It had been a long day. I had dropped off our kindergartener at school, rushed downtown for a court hearing, sailed back to my law office for a conference call, and put the finishing touches on material for the writing course I teach as an adjunct professor. I made it home in time for dinner and helped with homework afterward (which meant asking Google how to divide fractions, because who remembers those things?).
My husband and I worked side-by-side to get the essential household and parenting tasks done. He (a former chef) cooked dinner; I (who can barely manage toast) cleaned up; and we divided and conquered bath time and bedtime, finally getting our three kids to sleep with books and prayers and only a little bit of bribery.
I was finishing the last of the dishes, feeling fatigued and thinking about the work still to be done, when my husband smiled and said, “You’re awesome. You work so hard, and you’re such a great mom.”
With those words, my exhaustion lessened, and my heart lifted.
I knew his words were heartfelt, and they made the day seem just a little bit easier. Those words made me feel valued. Although no marriage is perfect, I believe these regular expressions of appreciation—exchanged regularly between us—are the glue that holds us together.

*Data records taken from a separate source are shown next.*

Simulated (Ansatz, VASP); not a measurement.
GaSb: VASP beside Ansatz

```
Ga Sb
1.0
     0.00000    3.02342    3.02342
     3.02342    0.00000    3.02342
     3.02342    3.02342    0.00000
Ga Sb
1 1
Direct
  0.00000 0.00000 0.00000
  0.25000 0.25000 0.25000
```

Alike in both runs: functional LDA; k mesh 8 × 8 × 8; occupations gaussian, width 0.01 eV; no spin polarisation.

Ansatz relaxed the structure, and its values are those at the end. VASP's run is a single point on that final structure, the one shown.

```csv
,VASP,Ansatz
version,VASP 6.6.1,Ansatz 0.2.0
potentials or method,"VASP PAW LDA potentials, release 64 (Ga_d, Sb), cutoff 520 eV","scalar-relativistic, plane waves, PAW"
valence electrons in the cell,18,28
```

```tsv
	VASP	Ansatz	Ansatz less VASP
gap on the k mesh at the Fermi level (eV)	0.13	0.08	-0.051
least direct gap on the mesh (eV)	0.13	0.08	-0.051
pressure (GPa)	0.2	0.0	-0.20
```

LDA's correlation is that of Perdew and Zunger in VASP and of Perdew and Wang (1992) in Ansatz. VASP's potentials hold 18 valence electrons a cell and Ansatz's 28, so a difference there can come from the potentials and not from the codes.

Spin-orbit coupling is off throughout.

This is not just my experience—it’s backed by science. In the field of positive psychology, researchers have time and again determined that gratitude makes you happy. In fact, researchers at the University of California-Berkeley have concluded that expressing gratitude is vital to maintaining romantic relationships. The UC Berkeley researchers note that feeling appreciated by your partner promotes your own appreciate feelings toward your partner—meaning that appreciation begets appreciation, which helps us to maintain happy relationships.
For my husband and me, these expressions come easily. But even for couples who aren’t naturally vocal about their appreciation—or those for whom appreciation is buried under the minutiae of daily life—an intentional practice of outward appreciation can become a habit that will strengthen your marriage.
Here are some tips to build a grateful marriage:
1. Give thanks silently first.
First, notice your spouse. Acknowledge to yourself the little things he does that make your life easier or that make you smile; notice how hard he is working on the backyard landscaping or that new project at work. Think about your spouse’s character and what makes him a good person. Our brains are wired to have a negativity bias, meaning we are more likely to notice the bad qualities in others. When we intentionally focus on the positive intentions and abilities of others, we are more likely to see the good in them.
2. Give thanks to your spouse.
When you notice the good stuff, vocalize it. Tell your spouse that you appreciate it when she makes dinner, or that you think he’s a really great dad. It doesn’t have to be a big production, but it must be sincere. Giving thanks also affirms your spouse’s best qualities; when you receive praise for something, you tend to continue that behavior.
3. Give thanks in front of your children.
When you express gratitude to your spouse, it helps strengthen your marriage. When you express gratitude for your spouse in front of your children, it strengthens the whole family unit. Children feel safe and secure in a family where they know that their parents respect one another, and expressions of gratitude set a good example of how to treat others. (My husband frequently tells our kids that they have a great mom, and I frequently tell the kids that they have a great dad. We are pretty sure we are right about this, and our kids follow our lead.) Conversely, disparaging remarks between parents—even if couched as jokes—can lead to insecurity, and it provides a poor example of the standard your children should expect in their own marriages someday.
4. Speak well of your spouse to others.
Early in our marriage, my husband came home from a guys’ night out and told me that he had spent the whole night talking to the guys about how great I am. That little bit of affirmation—the thought that my husband spoke highly of me to his friends—made me feel more loved and valued that almost anything else. Speaking well of your spouse to others (when your spouse is there, and when he is not) ensures that you remain focused on the positive, helps your spouse to feel valued, and strengthens your bond in the long run.
Giving thanks is an easy and rewarding habit to cultivate—and it can bring a happier, more stable marriage and family.